Kepler mission

All posts tagged Kepler mission

Boise State’s research computing group is hosting a conference today and tomorrow on scientific computing. Along with several others, I was invited to give a 7-min, lightning talk about our research group‘s use of computing.

One of the research computing things we do is time-series analysis to look for new planets in data from the Kepler/K2 Mission. So I talked about the new planets our group has helped find – my talk is below.

 

 

Planetary radii and orbital periods for planets (black circles) and planetary candidates (red circles) discovered by the Kepler mission. The dashed curves shows how close different planets can get to their host stars before they would be tidally disrupted. Taken from Jackson et al. (2016).

Exciting news – just today, my research group had another paper accepted for publication, so we’ve added one more tiny brick to the edifice of human knowledge.

This paper explored tidal disruption of gaseous exoplanets. Over the last few decades, astronomers have discovered thousands of planets outside of our solar system, so-called “exoplanets”.

Most of the planets do not resemble planets in our solar system, and owing to biases in the way we find the planets, many of them are big, gas balls like Jupiter but orbiting much closer to their host stars than planets in our solar system – these planets are called “hot Jupiters“. The figure at left shows how close some of these planets are to their host stars.

Many of these hot Jupiters are doomed to spiral in toward their host stars, and when they get too close, the star’s gravity can rip them apart in a process called “tidal disruption“.

In our recent paper, we studied that process to try to understand how close a planet can get before it’s ripped apart and what might happen as it’s being ripped apart. The upshot of our study is that planets might get ripped apart a little farther from their stars than is often assumed BUT that ripping-apart process might proceed fairly slowly, over billions of years.

Flux time series for Boyajian's star, showing the 4-year Kepler observations. From Boyajian et al. (2016).

Flux time series for Boyajian’s star, showing the 4-year Kepler observations. From Boyajian et al. (2016).

At journal club today, we discussed a recent study from Jason Wright and Steinn Sigurdsson at PSU astronomy on a strangely dimming star observed by the Kepler mission.

The star has been called the WTF star (‘Where’s the Flux?’), Tabby’s Star (and probably a few more colorful things by perplexed astronomers), but Wright and Sigurdsson invoke the long astronomical tradition of naming noteworthy stars with their discoverers’ last names — they call it Boyajian’s Star, after Dr. Tabetha Boyajian, astronomer royale at Yale.

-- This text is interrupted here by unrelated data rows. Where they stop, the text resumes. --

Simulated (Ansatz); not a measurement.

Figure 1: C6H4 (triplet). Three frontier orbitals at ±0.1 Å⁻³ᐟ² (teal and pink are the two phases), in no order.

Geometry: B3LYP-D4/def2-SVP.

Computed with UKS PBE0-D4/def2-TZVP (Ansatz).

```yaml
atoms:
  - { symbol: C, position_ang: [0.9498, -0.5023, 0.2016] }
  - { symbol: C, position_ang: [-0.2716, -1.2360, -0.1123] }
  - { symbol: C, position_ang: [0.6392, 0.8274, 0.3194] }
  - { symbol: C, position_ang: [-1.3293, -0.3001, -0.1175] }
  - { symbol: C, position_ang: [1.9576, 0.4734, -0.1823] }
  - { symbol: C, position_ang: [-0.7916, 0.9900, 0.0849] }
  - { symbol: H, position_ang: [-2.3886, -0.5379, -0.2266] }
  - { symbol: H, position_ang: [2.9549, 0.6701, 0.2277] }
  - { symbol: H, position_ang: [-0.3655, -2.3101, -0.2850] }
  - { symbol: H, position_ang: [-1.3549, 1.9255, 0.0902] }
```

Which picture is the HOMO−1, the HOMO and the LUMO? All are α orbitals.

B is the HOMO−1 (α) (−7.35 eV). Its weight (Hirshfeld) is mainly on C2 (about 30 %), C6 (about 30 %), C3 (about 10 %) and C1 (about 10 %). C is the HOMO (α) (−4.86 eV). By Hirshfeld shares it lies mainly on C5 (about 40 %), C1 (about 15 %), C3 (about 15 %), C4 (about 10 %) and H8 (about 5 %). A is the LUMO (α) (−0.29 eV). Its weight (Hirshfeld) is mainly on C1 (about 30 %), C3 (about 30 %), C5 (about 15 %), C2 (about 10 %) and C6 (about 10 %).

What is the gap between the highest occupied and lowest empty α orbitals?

The strange thing about Boyajian’s star is that the Kepler mission observed the star to dim dramatically several times over a few years, dropping by 20% over the course of a few days several times over a few hundred days. That would be like having a partial solar eclipse that lasted 96 hours every few months. Even stranger, recent analyses of 100+ year old photographic plates suggest the star has been dimming, unnoticed, for a long time.

Various explanations for this strange behavior have been proposed, from enormous swarms of comets obscuring the star to alien megastructures, and Wright does a very good job exploring the different possibilities on his blog.

But as usually happens in astronomy, the most exciting explanations are the least likely (probably not an alien Dyson sphere), and Wright and Sigurdsson favor the idea that some sort of interstellar material between the Earth and Boyajian’s star is obscuring the star. Wright and Sigurdsson point out that, by measuring the distance to the star, the Gaia mission will help us resolve the mystery.

Artist's conception of tidal disruption of a gas giant planet.

Artist’s conception of tidal disruption of a gas giant planet.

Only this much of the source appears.